Information technology provides networks through which communication at second and minute intervals is possible among social groups. This technology is available in many developing countries in Africa and Asia also in rural areas at affordable costs. Data on the functioning of monitoring services during civil wars and crises in Burundi and Rwanda showed that community based monitoring networks were by far more robust and reliable than high-technology systems (dataloggers, monitoring stations). A network of local residents reading and writing down water levels and being linked by several sentinels provided most of the data even during years of civil wars in Central and Eastern Africa. This was the only active source of information on the distribution of water resources.

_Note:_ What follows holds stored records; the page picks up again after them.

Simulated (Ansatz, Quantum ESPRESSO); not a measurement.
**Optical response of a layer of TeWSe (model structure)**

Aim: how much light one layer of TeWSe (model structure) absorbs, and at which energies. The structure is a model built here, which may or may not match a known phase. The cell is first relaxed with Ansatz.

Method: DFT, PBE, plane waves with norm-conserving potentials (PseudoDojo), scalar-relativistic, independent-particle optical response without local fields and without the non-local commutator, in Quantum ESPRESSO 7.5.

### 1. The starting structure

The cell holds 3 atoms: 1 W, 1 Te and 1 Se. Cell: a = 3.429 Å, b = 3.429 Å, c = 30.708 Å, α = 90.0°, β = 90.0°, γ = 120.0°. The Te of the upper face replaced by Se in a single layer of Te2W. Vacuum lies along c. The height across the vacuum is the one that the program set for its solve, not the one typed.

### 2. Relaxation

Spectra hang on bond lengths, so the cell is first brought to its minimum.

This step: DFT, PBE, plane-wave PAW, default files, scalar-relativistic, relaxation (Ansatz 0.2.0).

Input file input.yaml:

Therefore, in a project for a National Master Plan for Water Resources of Rwanda, a resident-based monitoring strategy is being developed. The working group on Social Hydrology at the IHF has launched training of locals that monitor hydrological system state and report to a processing unit by sending information through a ShMS (a Short hydrological Messaging Service). The regular monitoring system provides central processing of data and re-distributes results back to all monitors and to regional and national agencies and stakeholders.
Methods to evolve this approach towards self-regulating systems are being investigated. The role of the social hydrologist is to simulate and recommend on behavioural rules using resident-based monitoring data. During preliminary studies, patterns of behaviour have been observed, analysed and translated to agent behaviour. Agent behaviour has then been simulated and modeled figuring observed rainfall distribution, runoff in tributaries, and modelled recharge and storage in aquifers based on physical process models. This approach requires a more complex physical simulation. The current approach is based on simultaneous monitoring of actions, behaviour and observed environmental data by independent monitor groups (social and hydrological). The identification of best practice as a set of rules relies on correlation analysis and multiple regression joining resident actions and environmental impact. Results indicate that resident-based monitoring can lead to improved and inherent sustainability and higher resilience.